Chase Mining Corporation Limited (ASX:CML) has been granted access to exploration areas by the local First Nation and has signed a drilling contract for a maiden program at the Lorraine project in Quebec, Canada.
The company's consultants Orix Geoscience met with The Anishinabeg of Kakinwawigak (The Long Point First Nation) to finalise an endorsement certificate to access the areas under their indigenous title and rights.
This meeting was chaired by Chief Mathias and as part of the agreement, the Long Point community will supply a team to cut access trails to the drill sites.
The endorsement certificate, together with the permit granted by the Quebec Ministry of Forests, Wildlife and Parks, provides statutory access permits to undertake the planned drill program within the Lorraine project area.
The endorsement certificate provides the Long Point First Nation’s (LPFN) consent to perform drilling activities as well as:
- To work in collaboration with LPFN;
- To respect and abstain from disrupting traditional activities of LPFN;
- To minimise environmental impacts; and
- To meet federal and provincial environmental and safety standards.
Drilling contractor Chibougamau Diamond Drilling Ltd (CDD), who drilled the Alotta project for the company in October 2018, has been awarded the contract for the Lorraine drilling program with mobilisation to site scheduled for August 6.
Logistical support for the program has also been finalised with cabins and core cutting facilities in place.
The company has planned a phase-I diamond drilling program of 1,310 metres in seven holes with an initial contingency of 1,190 metres.

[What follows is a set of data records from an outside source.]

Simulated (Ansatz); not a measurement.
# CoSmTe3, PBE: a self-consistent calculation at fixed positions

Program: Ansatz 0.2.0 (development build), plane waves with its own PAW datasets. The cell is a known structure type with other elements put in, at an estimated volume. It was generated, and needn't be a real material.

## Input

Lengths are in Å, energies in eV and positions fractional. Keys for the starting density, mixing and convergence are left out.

As follow-up to the recent peer view of the VTEM plate models, an Orix Geoscience field crew revisited each site to mark-out drill collars and assess any access issues due to topography, resulting in a collar move for several of the holes.
None of the moves will impact on the ability to intersect the primary plate position as planned and there will be minor changes to the hole azimuths and inclination compared to the original coordinates.
This, as well as progress of physical access clearing by the LPFN team, may result in a change to the order in which the anomalies will be drilled to not further delay the start date.